Last month, the U.S. Department of Education released guidance on the proper use, storage and security of student data being generated by new online educational resources. Published by the Department’s new Privacy Technical Assistance Center, the guidance titled “Protecting Student Privacy While Using Online Educational Services: Requirements and Best Practices” provides answers to certain questions regarding schools’ and school districts’ obligations to protect student information under the Family Educational Rights and Privacy Act (FERPA) while using online educational resources. The Department also offers its best practices for using online educational resources. The Department generally advises that schools’ obligations under FERPA largely depend on the specific type of online educational resource being used.

For example, the Department states that whether student information used in online educational services is protected by FERPA depends on the particular type of online educational service being used. Certain types of online educational resources do not require that any personally identifiable information be disclosed, such as programs that allow students to complete interactive exercises without requiring a student to log in. Other resources, however, allow students and their parents to log in and access class materials, in which students’ names and contact information would need to be disclosed in order to set up student accounts. If personally identifiable information is disclosed to an online provider, schools and school districts must either: (1) obtain parental consent (or student consent if the student is 18 or over); or (2) ensure that the disclosure meets one of FERPA’s exceptions to the written consent requirement or constitutes the release of “directory information.” The Department notes that the “school official” exception may be applicable for certain disclosures.

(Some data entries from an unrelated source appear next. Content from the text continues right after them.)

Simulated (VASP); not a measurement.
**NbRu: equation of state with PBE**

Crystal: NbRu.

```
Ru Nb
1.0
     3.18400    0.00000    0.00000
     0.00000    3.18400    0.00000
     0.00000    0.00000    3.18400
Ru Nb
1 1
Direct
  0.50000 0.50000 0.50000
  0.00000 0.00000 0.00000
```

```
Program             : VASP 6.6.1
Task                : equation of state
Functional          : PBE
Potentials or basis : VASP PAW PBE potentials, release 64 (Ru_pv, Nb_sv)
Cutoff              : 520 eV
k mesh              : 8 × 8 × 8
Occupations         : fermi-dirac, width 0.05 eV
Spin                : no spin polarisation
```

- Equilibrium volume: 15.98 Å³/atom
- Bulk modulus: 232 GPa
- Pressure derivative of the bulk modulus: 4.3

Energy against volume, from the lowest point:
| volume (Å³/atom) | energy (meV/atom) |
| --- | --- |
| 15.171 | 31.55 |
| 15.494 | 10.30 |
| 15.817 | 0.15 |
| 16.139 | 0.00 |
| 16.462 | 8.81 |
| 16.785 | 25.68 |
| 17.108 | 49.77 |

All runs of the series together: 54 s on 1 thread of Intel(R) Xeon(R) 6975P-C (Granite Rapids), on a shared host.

The Department also recommends various best practices to schools and school districts when using online educational resources, such as:

  • Maintain awareness of other relevant federal, state, tribal or local laws, including the Children’s Online Privacy and Protection Act.
  • Be aware of which online educational services are currently being used in your district.
  • Have policies and procedures to evaluate and approve proposed online educational services.
  • When possible, use a written contract or legal agreement between the school and the online educational resource provider.
  • Use caution and take extra steps before accepting “Click-Wrap” licenses for consumer apps.
  • Be transparent with parents and students.
  • Consider whether parental consent is appropriate in certain circumstances.